The Firkin for March 2017


The Great Ballast Point boycott hashtagged this month in yet another bright example of why one should not immediately react and instead investigate, at least a little.

The gist being that the new owners, Constellation Brands, donated money politically. Which is legal (at least for the foreseeable future) and well within their rights to do. What raised the ire was who got the money. Well, some of their money, to be more precise.

Setting aside the notion that business ventures tend to donate to those in power for rules that would help them and them alone, it seems that certain people on both sides of the aisle will call foul anytime their “team” loses out.

If Constellation had donated 100% to Democratic party members, there would be no fuss from these people. The boycotters would probably not even look at the voting records of the money getters to see if they hewed to the Democratic party line.

I have not delved into the numbers to give you a Democrat/Republican percentage breakdown. I would rather read about hops or watch Iron Fist then depress myself with political reality.

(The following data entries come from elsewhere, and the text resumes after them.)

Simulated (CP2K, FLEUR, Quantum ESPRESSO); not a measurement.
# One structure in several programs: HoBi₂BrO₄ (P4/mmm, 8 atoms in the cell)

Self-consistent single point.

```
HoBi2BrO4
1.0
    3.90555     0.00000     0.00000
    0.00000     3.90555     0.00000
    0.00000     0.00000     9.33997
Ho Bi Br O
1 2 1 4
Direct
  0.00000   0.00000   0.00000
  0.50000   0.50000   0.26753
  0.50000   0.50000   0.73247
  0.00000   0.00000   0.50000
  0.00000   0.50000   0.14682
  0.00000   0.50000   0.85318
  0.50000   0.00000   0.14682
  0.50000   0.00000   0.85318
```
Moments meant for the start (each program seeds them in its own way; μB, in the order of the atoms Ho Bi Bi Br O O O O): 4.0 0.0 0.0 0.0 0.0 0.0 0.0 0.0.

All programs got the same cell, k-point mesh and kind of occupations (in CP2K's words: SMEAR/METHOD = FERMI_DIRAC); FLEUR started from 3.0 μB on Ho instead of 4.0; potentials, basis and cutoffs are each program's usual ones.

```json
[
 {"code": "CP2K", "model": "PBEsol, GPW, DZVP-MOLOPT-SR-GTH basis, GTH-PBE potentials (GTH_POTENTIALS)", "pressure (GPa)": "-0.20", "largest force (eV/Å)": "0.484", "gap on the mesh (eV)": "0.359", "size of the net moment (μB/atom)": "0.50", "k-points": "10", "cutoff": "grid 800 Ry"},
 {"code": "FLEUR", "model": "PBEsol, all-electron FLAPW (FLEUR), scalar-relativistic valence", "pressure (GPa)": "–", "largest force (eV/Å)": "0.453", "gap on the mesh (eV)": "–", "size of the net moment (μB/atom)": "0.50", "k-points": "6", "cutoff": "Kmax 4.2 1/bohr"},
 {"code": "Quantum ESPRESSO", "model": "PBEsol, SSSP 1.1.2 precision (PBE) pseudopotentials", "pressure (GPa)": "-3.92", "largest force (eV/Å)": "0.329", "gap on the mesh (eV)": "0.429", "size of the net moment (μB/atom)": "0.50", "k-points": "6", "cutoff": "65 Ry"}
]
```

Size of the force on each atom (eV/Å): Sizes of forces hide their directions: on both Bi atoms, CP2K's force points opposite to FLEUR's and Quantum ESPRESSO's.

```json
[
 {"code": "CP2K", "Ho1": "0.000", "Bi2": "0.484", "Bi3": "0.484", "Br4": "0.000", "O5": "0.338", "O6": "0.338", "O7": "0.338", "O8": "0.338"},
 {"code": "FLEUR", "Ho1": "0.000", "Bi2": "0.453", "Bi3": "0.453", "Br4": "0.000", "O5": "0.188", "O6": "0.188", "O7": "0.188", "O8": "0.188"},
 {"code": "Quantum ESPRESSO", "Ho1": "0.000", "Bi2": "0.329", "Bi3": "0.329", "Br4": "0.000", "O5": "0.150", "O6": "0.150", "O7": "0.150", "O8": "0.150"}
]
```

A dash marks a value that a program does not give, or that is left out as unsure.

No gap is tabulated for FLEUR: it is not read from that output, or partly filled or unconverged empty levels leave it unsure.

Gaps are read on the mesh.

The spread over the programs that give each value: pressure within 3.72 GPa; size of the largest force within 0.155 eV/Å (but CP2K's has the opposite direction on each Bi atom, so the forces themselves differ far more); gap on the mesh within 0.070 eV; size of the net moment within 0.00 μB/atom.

What I can say is that no one should spread unsubstantiated facts or partial facts or “alternative” facts. You can say that Constellation donated to Paul Ryan’s campaign amongst other PAC spending and that, by your morality, you will no longer buy Ballast Point beer.

You cannot leave out the words from “Amongst” through “morality” from your phrasing and you also have to dig through what else Constellation owns and not buy those products either.

If you meet those conditions, then by all means, boycott away. But if a random dude/dudette on Facebook can call you out, then you haven’t done your homework. And no matter how un-fun homework is, it always has to be done.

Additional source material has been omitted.